Should India have only one official language instead of two? Does Hindi qualify to be the chosen one over English? While there are for and against arguments, here are some political insights on picking Hindi as the official language of the country.

Speaking to My Nation, Professor Rajaram Tolpadi, who has worked closely with freedom fighter Ram Manohar Lohia, shared his views. Lohia had proposed to make Hindi as the official language of India.

The question of having country's own official language became prominent during the nationalist movement. Leaders in the north of India unanimously had agreed on Hindi as the national language.

Lohia even had started Angrezi Hathao movement, which meant “Remove English”. The basic argument of this movement was to pick any Indian language as the country's official one as an alternative to using English. Hindi was not pushed as the only choice but was one among a number of other Indian languages.

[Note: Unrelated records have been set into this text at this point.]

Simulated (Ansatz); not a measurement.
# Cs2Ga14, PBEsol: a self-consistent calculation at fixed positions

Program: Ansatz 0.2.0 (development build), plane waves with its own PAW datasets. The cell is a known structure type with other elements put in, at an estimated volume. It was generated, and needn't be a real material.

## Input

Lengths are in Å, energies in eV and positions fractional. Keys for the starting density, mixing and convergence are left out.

As Hindi and other languages were derived from the same, were spoken by the majority of Indian population, it was considered as an option. But Lohia's argument was that every Indian language is important and must be given equal preference. So a formula of using Hindi along with the language of that particular state was proposed.

"What Lohia’s suggestion was that whenever the Centre wanted to communicate to a state, the official letters should be in Hindi as well as in the language of that particular state. For example, if a letter has to be sent to the Chief Minister of Karnataka, one side of the letter should be in Hindi and the other side in Kannada. Likewise, in Tamil Nadu it will be in Hindi and Tamil," said Professor Tolpadi.

"But this idea was not carried forward as the bureaucrats working in the administration, led by the then British government were stuck to the use of colonial language English for official purposes. This was also favoured by the then Prime Minister Jawaharlal Nehru and English was accepted as the official language," the professor added.

Another reason for the fallout of Hindi was that Lohia's argument was misread, says Prof Tolpadi. His proposal was misunderstood as making Hindi the ultimate language and subduing all the regional languages, according to Prof Tolpadi.

Speaking about the dissent of South Indian states to consider Hindi as the official language, the above said argument was believed in the south. As there are very less number of Hindi speakers, this idea of Lohia was rejected outright.

On Karnataka as a whole, Prof Tolpadi feels that apart from some groups who fight in the name of “protecting Kannada”, the state is not completely against use of Hindi.

North Karnataka has Marathi influence. In fact, many regions in North Karnataka actively took part in the Tilakite Movement organised by freedom fighter Bal Gangadhar Tilak from Maharashtra. Parts of Bellary have Telugu connection and areas bordering Kerala have Malayalam influence.

Hence, Karnataka is diverse and is living with many languages and is not against Hindi as much as the people of Andhra Pradesh, Telangana, Tamil Nadu and Kerala.

"The recent development of identifying Hindi with Hindustan and Hinduism is the overstretching of the agenda of Hindi. This has led to Hindi imperialism. Demanding others to speak Hindi and the attitude of the North, relating Hindi to being Indian, has led to resentment from the states where there is not much use of Hindi," explained Prof Tolpadi.

So is this an attitude problem rather than a political agenda?

In terms of considering the linguistic aspects of Hindi, a linguist Dibyajyothi Jana is of the opinion that though Dravidian culture and languages being pushed to the South is a popular notion, there are many competing proposals including otherwise unknown languages like Witzel's proposal of “Para-Munda” which states that neither Aryans nor Dravidians built or destroyed the Harappa civilisation and calls both of them as intruders.

But just like the Dravidian theory, Witzel's theories have also been confronted for lack of proof.

Speaking about the concept of sanskritising the native Dravidian languages, Jana says that this phrase is misleading. He opines that the term is simply used to denote the modernising of languages.

"The phenomenon would be akin to how many tribal people in modern India are abandoning their heritage languages and moving over to the local dominant or state languages. But when they adopt this (for them) new language, they develop a somewhat distinct way of speaking it – it may include detectable traces of their respective heritage (tribal) languages – in accent, syntax, and to an extent vocabulary," Jana said.

“Spoken Vedic Sanskrit was also adopted in a similar way all over the Indo-Gangetic plains around 1000 BC. While the educated standard form of the language, as used in the Vedas, Brahmanas, Upanishads and others remained reasonably unified throughout this whole region (but changed with time), the spoken forms diverged, and eventually emerged as local dialects, often called Prakrits," Jana added.

Thus these are two distinct ways (political and linguistic) of looking at the Hindi phenomenon. As confusion over making Hindi as the official national language remains, the different way of approach and Lohia's argument put together may play a vital role in providing a solution to the decades old problem.